Training for Success

Posted Thursday, April 11th, 2019 by Sterling Volunteers Staff

You’ve successfully recruited all of the volunteers and staff you need to support your cause. They’re eager, they’re ready to go, and now it’s time to begin training, but is your organization doing everything it can to ensure your training program is effective?

In a recent webinar, which can now be viewed on-demand, nonprofit expert Beth Steinhorn shared strategies for how organizations can better set their volunteers and staff up for long-term success through training. She included an anecdote from the day prior to the webinar, when she was conducting some interviews with the volunteer team at an organization with a well-established, strategic volunteer training program.

“[The organization] provides extensive training to volunteers, and even includes volunteer engagement in all new employee orientations. And yet, the team shared with us that there are still many staff members who are reluctant to provide feedback to volunteers or to take on new volunteers because they don’t really understand how to engage and whether engaging volunteers would be worth the time,” Beth shared.

“What really stood out for us is that training is still a vital need, even in this well-established organization. Training is not just about providing volunteers with the training they need to be successful, but staff as well,” Beth said.

Beth Steinhorn is the president of VQ Volunteer Strategies, partnering with organizations through strategic and innovative engagement. She’s the author of multiple books and articles on strategic engagement and is known for her inspiring presentations.

Training is about context as much as it is content.

It’s important to think about the context of the training you provide your volunteers and staff, and to consider the way your organization delivers training information. The way you engage is crucial to making the training effective.

Consider the context: Orientations

Holding an orientation sets the stage for volunteer accountability, providing volunteers with information they need to understand their role in the organization. Orientations introduce volunteers to your team, the organization and other volunteers and provide context for the work.

  • What are you calling your orientation?
  • Is it in-person or online?
  • Who runs your training: Staff, volunteers or a partner?
  • Is screening part of the interview process or does it happen some other time?
  • What info should you collect and what updates should you provide?

Consider the context: Volunteer training programs

Help your volunteers succeed. Effective volunteer training ensures every volunteer has the knowledge and skills they need to be successful in their roles – no matter what that role is.

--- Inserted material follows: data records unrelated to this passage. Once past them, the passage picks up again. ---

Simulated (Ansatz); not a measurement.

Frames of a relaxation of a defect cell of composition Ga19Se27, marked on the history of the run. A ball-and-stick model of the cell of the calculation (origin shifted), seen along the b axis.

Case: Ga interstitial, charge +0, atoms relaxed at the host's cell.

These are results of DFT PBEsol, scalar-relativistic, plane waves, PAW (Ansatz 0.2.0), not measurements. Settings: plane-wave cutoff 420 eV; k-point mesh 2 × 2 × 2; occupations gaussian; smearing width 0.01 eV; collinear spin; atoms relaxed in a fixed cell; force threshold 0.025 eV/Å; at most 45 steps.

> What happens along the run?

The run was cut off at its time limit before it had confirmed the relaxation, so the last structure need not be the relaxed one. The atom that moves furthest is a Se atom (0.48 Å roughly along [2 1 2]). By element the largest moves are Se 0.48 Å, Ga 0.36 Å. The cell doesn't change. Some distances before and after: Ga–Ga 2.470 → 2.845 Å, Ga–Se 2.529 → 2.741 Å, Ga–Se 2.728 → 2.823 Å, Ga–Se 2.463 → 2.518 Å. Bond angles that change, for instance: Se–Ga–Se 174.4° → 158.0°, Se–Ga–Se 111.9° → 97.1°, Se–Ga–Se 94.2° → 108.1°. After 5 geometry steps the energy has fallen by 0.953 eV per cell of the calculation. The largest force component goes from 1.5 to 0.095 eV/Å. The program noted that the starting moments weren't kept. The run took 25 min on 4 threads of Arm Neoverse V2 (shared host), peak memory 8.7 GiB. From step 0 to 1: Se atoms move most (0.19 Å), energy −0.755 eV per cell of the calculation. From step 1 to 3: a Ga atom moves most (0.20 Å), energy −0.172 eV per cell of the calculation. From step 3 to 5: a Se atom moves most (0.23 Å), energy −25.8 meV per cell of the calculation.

  • Communicate your mission
  • Help them build skills that grow success
  • Clarify protocols and procedures
  • Ensure safety and compliance
  • Build camaraderie and rapport
  • Increase retention

Consider the context: Presenting content

Which parts of your program are best learned on-the-job instead of in a formal training? Skills and knowledge are two different things and it’s important to consider when and how to present the two different types of content. When you’re determining which training content to present, the most important question you can ask yourselves is “what gaps in knowledge or skill would impede the volunteer in this role?”

  • In-person workshops of all varieties
  • On-demand recordings
  • Online resource centers
  • Formal mentoring
  • On-the-job experience
  • Continuing education
  • Job aids and tools
  • Day of training for episodic volunteers

Is your training working?

When Beth interviewed the organization referenced above, she found some gaps in their training program, and there’s no shame in that. Assessing your training program is all in the spirit of constant improvement.

Here we’ll look at some of Beth’s tips for building a system to assess your training programs. It can be broken down into two main ideas:

Assessing trainees and evaluating training

It’s important to ensure that the volunteers and staff you’re training have acquired the skills they need to do the required work. You can check in with them via testing or by observing them yourself.

You also need to seek out feedback from your trainees to ensure the training you’re providing is effective. Consider offering surveys, conducting interviews, looking at program data or even just asking for informal feedback.

Volunteers aren’t the only ones who can benefit from a good training program

Your staff will benefit from training programs focused on how to engage and support volunteers, as well. Survey your staff and making observations on the job. The conclusions you make should be based on your organizational goals and priorities.

As a consultant, coach and champion it’s your job to identify training opportunities for your staff. You likely already have opportunities built into your program, such as orientation, professional development or coaching programs.

One way to encourage training participation is to provide an internal credentialing program or help your staff achieve external accreditation to nurture your organization’s culture of learning.